It led to people sharing some really wild, awful, and downright bizarre business practices they've witnessed as customers/employees:
Here's what they shared:
"I served at a restaurant where we wore pagers that buzzed us when a table's food was ready. Good idea, right? Well, the owners had the policy that you had to immediately go pick up the food no matter what, and that included if you were in the middle of taking another table's order. They said that people 'understand' and are 'cool with it.' They weren't."
"I worked at a restaurant that wouldn’t let people get a refund on their food even though there was a cockroach in it. Instead, they offered a 10% discount on the food, as per their 'policy.' Needless to say this restaurant no longer exists."
"My friend worked at a dog kennel that would give tours to prospective clients, showing off how each dog would get its own indoor/outdoor area and specialized attention. Then, when the holidays came, they got more bookings than they could accommodate, so they set up cages and stacked kennels in a back room."
"I worked for a big car rental company in the returns department. They would push us to find and charge customers for any new damage on their cars by awarding bonuses on top of our monthly salary. We were given mirrors to look for scratches under the cars where costumers would normally not have checked before they rented the car."
"Any company/service that allows you to sign up using the internet with minimal verification, but requires you to either produce ID, bills, proof of address, or show up in person to cancel that service."
"There was a vendor at the market who sold homemade almond milk. They had a few flavors, which were all a bit unusual, but very good. After a few months, they decided to stop selling almond milk and start selling almond milk subscriptions. You were not able to buy one at a time."
"I worked at a Mexican restaurant that would reuse salsa.
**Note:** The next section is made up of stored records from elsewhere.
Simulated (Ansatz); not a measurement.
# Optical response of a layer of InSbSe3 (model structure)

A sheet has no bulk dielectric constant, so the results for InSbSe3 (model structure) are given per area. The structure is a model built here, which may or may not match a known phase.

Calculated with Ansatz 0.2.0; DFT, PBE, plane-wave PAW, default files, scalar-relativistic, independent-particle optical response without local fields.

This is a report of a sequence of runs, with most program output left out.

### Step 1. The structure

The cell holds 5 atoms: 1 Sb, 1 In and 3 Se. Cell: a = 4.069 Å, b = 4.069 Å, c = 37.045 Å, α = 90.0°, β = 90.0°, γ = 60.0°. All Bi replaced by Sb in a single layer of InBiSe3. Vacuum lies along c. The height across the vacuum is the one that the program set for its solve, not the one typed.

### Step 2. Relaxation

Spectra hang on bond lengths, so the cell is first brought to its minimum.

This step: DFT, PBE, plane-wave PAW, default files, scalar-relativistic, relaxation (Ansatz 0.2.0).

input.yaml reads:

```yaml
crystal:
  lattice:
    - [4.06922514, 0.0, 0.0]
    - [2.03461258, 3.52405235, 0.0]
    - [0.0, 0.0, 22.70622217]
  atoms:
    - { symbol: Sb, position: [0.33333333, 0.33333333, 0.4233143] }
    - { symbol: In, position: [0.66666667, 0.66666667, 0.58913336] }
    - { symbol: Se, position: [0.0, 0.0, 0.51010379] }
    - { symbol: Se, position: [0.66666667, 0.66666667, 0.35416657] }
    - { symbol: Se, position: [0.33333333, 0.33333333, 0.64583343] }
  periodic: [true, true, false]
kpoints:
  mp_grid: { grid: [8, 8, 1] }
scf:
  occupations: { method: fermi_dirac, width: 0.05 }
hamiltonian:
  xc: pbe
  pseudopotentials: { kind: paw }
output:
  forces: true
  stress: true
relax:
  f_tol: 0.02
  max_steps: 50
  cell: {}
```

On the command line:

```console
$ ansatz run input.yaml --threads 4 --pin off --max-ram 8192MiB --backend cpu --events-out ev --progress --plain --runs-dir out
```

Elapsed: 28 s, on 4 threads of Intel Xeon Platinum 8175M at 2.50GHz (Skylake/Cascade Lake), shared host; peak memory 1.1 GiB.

They had two pitchers in the back — one for red and one for green salsa. Any uneaten salsa that was left on the tables was dumped into the corresponding pitcher until it was full (usually a couple of days), and then it was re-poured into the small dipping bowls for the customers."
"I worked at a deli. On my first day, the first thing I witnessed the owner do was take the packaging off latkes that had gone bad, scrape the mold off of them, and then reheat them in the oven and repackage them."